Italy adopts law on widened definition of self-defense

By Agence France-Presse

The Italian Senate on Thursday signed into law a widened definition of legitimate self-defense, in line with a manifesto promise of far-right Interior Minister Matteo Salvini.

"It's a very beautiful day -- finally, Italians' sacrosanct right to legitimate self-defense has been confirmed," said Salvini, who also serves as first deputy prime minister.

"From today, miscreants will know it will be more difficult to be a burglar in Italy -- it will become a still more dangerous undertaking," Salvini said after the Senate passed the bill by 201 votes to 38.

The legislation, passed on its third reading, will limit legal action against persons who fire on an intruder.

Previously, the law had required proof that an intruder posed an immediate physical threat to the householder.

The new law renders defense legitimate in a person's home against a perceived threat of violence from someone trespassing on their property.

The law also offers free legal aid and defense counsel costs for those who kill or injure an intruder then claim legitimate self-defense.

The law also toughens sentences for theft, burglary and shoplifting, while making the release from custody in such cases conditional on payment of damages.

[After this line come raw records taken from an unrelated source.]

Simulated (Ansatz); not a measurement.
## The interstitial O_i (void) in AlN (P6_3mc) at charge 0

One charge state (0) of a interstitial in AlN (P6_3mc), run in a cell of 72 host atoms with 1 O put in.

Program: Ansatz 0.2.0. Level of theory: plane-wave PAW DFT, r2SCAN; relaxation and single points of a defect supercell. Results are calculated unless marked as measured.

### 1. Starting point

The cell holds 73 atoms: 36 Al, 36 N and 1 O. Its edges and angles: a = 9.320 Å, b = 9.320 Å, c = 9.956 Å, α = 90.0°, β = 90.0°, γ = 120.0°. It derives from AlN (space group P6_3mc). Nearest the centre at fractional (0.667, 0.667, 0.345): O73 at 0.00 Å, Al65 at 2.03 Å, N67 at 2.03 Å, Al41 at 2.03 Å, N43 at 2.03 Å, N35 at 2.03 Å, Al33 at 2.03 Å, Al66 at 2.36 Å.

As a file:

Salvini's far-right League party, in a coalition government formed last year with the anti-establishment Five Star Movement, campaigned on behalf of individuals and traders facing justice for killing unarmed burglars.

Magistrates, however, have warned the new law could have dangerous effects, "reducing magistrates' scope for interpretation" of such cases.

"It is important to remember that... even with this new law, penal proceedings will be opened and investigations will be undertaken," Francesco Minisci, president of Italy's National Association of Magistrates (ANM), said in a statement.